Environmental Funding For Guyana Must Cater for Mangroves Too

An aerial view of a mangrove forest along the Guyana coast.
Approximately 90 per cent of Guyana’s population lives on a
narrow coastline strip a half to one metre below sea level.
Courtesy: Ministry of the Presidency/OCC/Kojo McPherson

By Desmond Brown
GEORGETOWN, Mar 8 2019 (IPS)

For several decades, Guyana has been using mangroves to protect
its coasts against natural hazards, and the country believes its
mangrove forests should be included in programmes like the REDD+ of
United Nations, in order to access financing to continue their
restoration and maintenance, as they complement miles of seawalls
that help to prevent flooding.

In recent years, the seawall barriers, which have existed since
the Dutch occupation of Guyana, have been breeched by severe
storms. This resulted in significant flooding, a danger which
scientists predict could become more frequent with climate
change.

The seawalls must also be maintained, and this is at an enormous
cost for Guyana which has been spending an average of 14 million
dollars a year to maintain and strengthen the defences.
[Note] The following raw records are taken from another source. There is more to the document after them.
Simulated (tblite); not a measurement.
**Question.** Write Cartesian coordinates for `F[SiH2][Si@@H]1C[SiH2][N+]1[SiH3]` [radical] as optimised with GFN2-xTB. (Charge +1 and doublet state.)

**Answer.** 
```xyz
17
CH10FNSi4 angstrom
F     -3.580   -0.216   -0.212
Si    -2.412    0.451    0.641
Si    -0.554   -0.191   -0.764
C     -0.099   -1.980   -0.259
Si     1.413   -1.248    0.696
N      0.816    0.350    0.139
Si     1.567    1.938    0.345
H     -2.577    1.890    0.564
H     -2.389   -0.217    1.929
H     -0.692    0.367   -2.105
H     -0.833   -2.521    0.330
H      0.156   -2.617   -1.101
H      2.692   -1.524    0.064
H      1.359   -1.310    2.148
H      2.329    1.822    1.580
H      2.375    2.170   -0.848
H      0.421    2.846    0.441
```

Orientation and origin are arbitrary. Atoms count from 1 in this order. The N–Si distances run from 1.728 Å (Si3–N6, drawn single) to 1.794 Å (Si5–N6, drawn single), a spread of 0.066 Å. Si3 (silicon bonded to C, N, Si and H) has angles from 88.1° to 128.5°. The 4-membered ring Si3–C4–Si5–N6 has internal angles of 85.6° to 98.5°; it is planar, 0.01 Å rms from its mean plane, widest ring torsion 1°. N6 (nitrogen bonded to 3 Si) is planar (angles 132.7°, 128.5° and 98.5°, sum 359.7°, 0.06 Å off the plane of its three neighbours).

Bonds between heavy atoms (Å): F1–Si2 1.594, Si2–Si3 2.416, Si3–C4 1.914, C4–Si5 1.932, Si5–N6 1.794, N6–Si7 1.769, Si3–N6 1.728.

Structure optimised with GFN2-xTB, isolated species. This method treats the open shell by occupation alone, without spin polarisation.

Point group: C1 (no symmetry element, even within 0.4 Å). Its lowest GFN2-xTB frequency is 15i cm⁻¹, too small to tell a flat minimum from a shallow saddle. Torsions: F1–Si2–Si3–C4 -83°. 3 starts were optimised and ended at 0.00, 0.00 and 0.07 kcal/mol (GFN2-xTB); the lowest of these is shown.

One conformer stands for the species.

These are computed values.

Joseph Harmon, Minister of State in the Ministry of the
President of Guyana, said given the importance of mangroves, they
should factor more in discussions about financing to help countries
build resilience to natural hazards and climate related risks.

“While we look at climate change, while we look at sustainable
livelihoods, we have a forest that is so inaccessible, but the
areas that are accessible are also threatened,” Harmon told
IPS.

“The fact that we’re on a low coastal plain, the issues of
environment and environmental funding must cater for mangroves as
well.”

Approximately 90 percent of Guyana’s population lives on a
narrow coastline strip a half to one metre below sea level, and
Harmon said almost 80 percent of the country’s productive means
are on the coast as well.

“We’ve actually started, several years ago, with the
establishment of mangroves as a form of defence from rising sea
levels,” he said.

“We would want to posit that in the way in which forest
coverage calculations are done, that mangrove protection, which
protects the persons on the coast, that must also be a feature of
your forest coverage because it does the same thing as the forest
in the hinterland.”

According to the Nature
Conservancy
and Wetlands
International
, mangroves don’t always provide a stand-alone
solution, and may need to be combined with other risk reduction
measures to achieve high levels of protection.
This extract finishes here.